We have entered the 4th year of LEGO® Super Mario releases: First we met Mario, and learned to play against the clock. In 2021, we were introduced to Marios bigger brother, Luigi, and learned to play together. Last year, we met Princess Peach, and learned to share gifts with each other with each other. With each year, we have seen new and innovative ways to play as well as a new range of buildable characters.
This year, it feels a little different: There is no new Electronic Smart Character, and no set of Collectable, Buildable Fuigures. We have two subthemes of sets: one takes us back to the earliest days of Nintendo’s electronic entertainment, with Donkey Kong, and his subsequent adventures; and another featuring more Koopalings in flying ships.

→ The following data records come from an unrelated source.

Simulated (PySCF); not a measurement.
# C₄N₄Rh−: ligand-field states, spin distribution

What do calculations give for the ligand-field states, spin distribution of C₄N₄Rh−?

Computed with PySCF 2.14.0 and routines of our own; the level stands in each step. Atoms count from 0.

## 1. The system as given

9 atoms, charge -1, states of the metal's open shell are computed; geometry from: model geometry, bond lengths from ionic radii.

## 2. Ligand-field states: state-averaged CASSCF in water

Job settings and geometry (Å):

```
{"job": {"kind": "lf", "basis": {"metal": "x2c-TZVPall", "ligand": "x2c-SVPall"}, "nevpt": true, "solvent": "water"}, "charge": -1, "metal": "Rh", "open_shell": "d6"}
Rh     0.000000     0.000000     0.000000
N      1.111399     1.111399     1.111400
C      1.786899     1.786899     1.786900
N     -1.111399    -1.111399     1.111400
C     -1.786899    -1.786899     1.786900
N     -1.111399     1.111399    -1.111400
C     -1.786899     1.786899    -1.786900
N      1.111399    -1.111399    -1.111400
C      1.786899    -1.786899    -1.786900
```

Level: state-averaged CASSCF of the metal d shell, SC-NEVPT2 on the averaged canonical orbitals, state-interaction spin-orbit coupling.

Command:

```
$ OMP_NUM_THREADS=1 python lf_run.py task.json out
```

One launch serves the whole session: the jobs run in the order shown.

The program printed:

Today, we will take a hands-on look at the first of these sets: 71424 Donkey Kong’s Tree House. This is the only set to feature the buildable Donkey Kong, as well as his Grandfather – Cranky Kong. According to lore, Cranky Kong is in fact the original Donkey Kong from the Arcade Game all those years ago. After All these years, I wonder if he has any misgivings towards Mario…
Before we start.
With every wave of LEGO Super Mario, there are new game mechanics and new sets and tiles to be scanned. And so, if you have played with LEGO Super Mario previously, you will know that he needs to be upgraded to recognise the new tiles and elements in gameplay. If Mario tries to scan a new tile, he will give a buzz and display a ‘download ‘ icon on his chest screen. A new version of the App has been available since the last week of July. As with previous versions, it is required to upgrade Mario’s firmware and provide instructions – both for the construction of the models and videos demonstrating the flow of play. You need to connect Mario to your phone or tablet by pressing the Bluetooth button on the back. Downloading the firmware takes a few minutes.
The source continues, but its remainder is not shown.